[cpp-threads] N2052 sequencing revisions & examples (moderately long)

Fri Mar 9 06:00:51 GMT 2007

Here's another stab at further revisions to N2052.

As explained below, there is a clear trade-off between the ability to have
the compiler eliminate synchronization on thread local objects (and hence
productively combine threads), and getting maximum ordering benefit out of
the normal fence-based implementations in connection with raw aromics.
I've heard strong requests in favor of both.

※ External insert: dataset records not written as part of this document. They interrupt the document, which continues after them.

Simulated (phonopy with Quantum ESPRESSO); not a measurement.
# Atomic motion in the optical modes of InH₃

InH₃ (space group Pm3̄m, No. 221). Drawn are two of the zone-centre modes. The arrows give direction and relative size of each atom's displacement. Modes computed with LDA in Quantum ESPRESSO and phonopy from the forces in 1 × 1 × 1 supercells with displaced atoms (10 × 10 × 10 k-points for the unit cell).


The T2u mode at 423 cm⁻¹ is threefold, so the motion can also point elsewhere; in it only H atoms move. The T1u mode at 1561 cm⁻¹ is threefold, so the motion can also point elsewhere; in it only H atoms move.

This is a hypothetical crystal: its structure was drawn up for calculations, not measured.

In this version, I favor thread-local synchronization elimination.
My intuition is that that's the right thing to do, but I don't
expect this to be adopted without debate.

1.10p1:
{On rereading, talking about interleaved execution here may be confusing, in
that it initially really makes too strong a statement, and then backs off
in later paragraphs.}
"The execution of the entire program consists of an interleaved execution of
all of its threads." ==>
"The execution of the entire program consists of an execution of all of its
threads. [Note: Usually the execution can be viewed as an interleaving of
all its threads.  However some kinds of atomic operations, for example,
allow executions inconsistent with a simple interleaving, as described below.]

1.10p4:
{Restate slightly:}
"The library defines a number of operations, such as operations on locks,
that are specially identified as synchronization operations."
==>
"The library defines a number of operations, such as operations on locks AND
ATOMIC OBJECTS, that are specially identified as synchronization operations."
{This is just a clarification.}

1.10p5:
{Delete paragraph.  Part of this is moved to 1.10p8.  The current plan
is to put any discussion of dependencies or out-of-thin-air values
in the atomics section of the library.}

{The note following 1.10p5 should also be deleted.}

1.10p7:
{Explicitly require "cache coherence" of "per variable TSO".  The second part
of this is in 1.10p10. Add:}
"All modifications to a particular memory location L occur in some
particular total order, referred to as the modification order for L."

{before the sentence (modifications in capitals):}

"An evaluation A that performs a release operation on a location L
synchronizes-with an evaluation B that performs an acquire operation on L and
reads EITHER the value written by A OR A LATER VALUE (IN MODIFICATION
ORDER)."

1.10p8:
{Replace the "inter-thread-ordered-before" condition with: }

"A is sequenced before B and either A performs an acquire operation, or
B performs a release operation"

{from 1.10p5}

1.10p10:
Change

"*  A is sequenced before or happens-before X, and"

to

"*  A is sequenced before or happens-before X, or A and X are synchronization
operations and A precedes X in the modification order, and"

What has been in flux recently:

- Whether all corresponding loads and stores or just acquire/release
ones contribute to synchronizes-with.  (This affects thread local
synchronization elinations vs. ordering strength.)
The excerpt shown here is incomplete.